Last week I told (the probably mythical) you about the new Morro Bay Art Association show, A Shift in Perspective, opening this Sunday — and the wall-hung photo I submitted for it.
As it happens, for the same show I also submitted the image at the top of this article, with the title The Great Adventure.
The photo and the title both come from an exhibition at Te Papa, the national museum of New Zealand, in Wellington. The exhibition chronicles New Zealand troops’ participation in a catastrophic military campaign in World War I, wherein British and Commonwealth troops invaded the Gallipoli peninsula in an attempt to capture the Dardanelles Strait, lock up the Black Sea, and capture Constantinople, knocking Turkey out of the war. Instead, the attackers suffered withering casualties in a months-long battle against well-entrenched and -armed Turkish soldiers, and eventually slunk away in defeat.
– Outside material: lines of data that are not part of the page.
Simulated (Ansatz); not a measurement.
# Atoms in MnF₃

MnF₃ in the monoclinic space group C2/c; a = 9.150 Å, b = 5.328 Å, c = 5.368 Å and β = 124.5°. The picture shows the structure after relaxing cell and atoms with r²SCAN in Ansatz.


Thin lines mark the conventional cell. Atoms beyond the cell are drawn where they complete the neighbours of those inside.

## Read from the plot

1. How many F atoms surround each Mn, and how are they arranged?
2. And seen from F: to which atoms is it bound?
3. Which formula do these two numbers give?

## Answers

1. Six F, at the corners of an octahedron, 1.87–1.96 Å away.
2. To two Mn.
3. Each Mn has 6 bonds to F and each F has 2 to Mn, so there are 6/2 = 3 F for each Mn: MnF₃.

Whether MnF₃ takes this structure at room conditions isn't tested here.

The campaign was the brainchild of then-First Lord of the Admiralty Winston Churchill, who would go on to demonstrate repeatedly throughout the next World War that as a military strategist he was an excellent politician.
But I digress.
The unforgettable Te Papa exhibition on Gallipoli gets its power from brilliantly executed, larger than life dioramas of dramatic moments from the battle such as the one depicted above. In the photo, the eye is confused as a strikingly real looking NZ soldier lunges forward in the foreground, firing his pistol even as his lifeblood drains from a mortal wound; while at the same time in the background, an uninvolved young man chats with a friend, ignoring the battle seemingly raging a few feet away.
The exhibition signage in the farther background announces “The Great Adventure,” a description that is undercut by both the obscene tragedy of the Gallipoli debacle, and the nonchalance of the young visitor.